Facing a Toronto Blue Jays lineup in which seemingly every batter was hitting a career .450 against him with three homers, Jamie Moyer turned in another bafflingly brilliant performance to give the Phillies a series win and, far more rare, a winning record in interleague play (9-8).
Moyer moved past Bob Feller--whom one can only assume is really irked about that, as he still probably can throw harder than Jamie at age 91--and Eppa Rixey with his 267th career victory, good for 36th all time. He also passed the late, great Robin Roberts for most home runs allowed all-time when Vernon Wells took him out in the third inning, the 505th career homer surrendered by Moyer. It's a dubious record that pays tribute to a great career--and it was the only time Toronto got on the board in Moyer's seven innings. He allowed six hits, walked none, and tied his season high with seven strikeouts.
On the offensive side, the Phils put 11 on the scoreboard without hitting any homers of their own. Four Toronto errors, and a number of other misplays, helped in this regard. The comedy started in the second inning--the top of the second, that is--when Ryan Howard walked on a very close full-count pitch, advanced to second on a Shane Victorino single and scored on the first of Ben Francisco's three hits on the day. After Raul Ibanez struck out, Wilson Valdez hit a tapper to shortstop that looked like his double play du jour, but Aaron Hill struggled with the exchange and the play went as a fielder's choice. Dan Sardinha followed with a two-run double, and Jimmy Rollins plated him with a bloop single to right that gave the Phils a 4-0 lead.

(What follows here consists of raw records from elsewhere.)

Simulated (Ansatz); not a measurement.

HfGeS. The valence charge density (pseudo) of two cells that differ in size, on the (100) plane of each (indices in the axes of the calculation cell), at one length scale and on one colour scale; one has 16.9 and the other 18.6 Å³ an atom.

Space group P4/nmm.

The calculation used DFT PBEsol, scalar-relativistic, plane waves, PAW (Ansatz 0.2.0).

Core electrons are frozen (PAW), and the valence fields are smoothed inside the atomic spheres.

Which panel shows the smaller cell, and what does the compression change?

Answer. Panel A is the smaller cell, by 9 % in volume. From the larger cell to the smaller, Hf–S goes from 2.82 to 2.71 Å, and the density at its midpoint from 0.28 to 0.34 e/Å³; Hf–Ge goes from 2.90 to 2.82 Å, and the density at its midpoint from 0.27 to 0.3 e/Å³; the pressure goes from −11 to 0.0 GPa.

After the Wells homer cut the lead in half in the bottom of the third, the Phils immediately got the two runs back when Ibanez singled with one out, Hill dropped the front end of what should have been another Valdez inning-ending DP, and Rollins and Chase Utley notched RBI singles after Sardinha struck out. But the roof really fell in three innings later, when Alex Gonzalez, Hill, and reliever Jason Frasor all committed errors as the Phils stretched their lead to 11-2, where it would stay.
With the Braves having lost 10-4 to Detroit, the Phils finish the weekend 2.5 games back in the NL East. The Mets trail Atlanta by just a half-game after beating the Twins 6-0.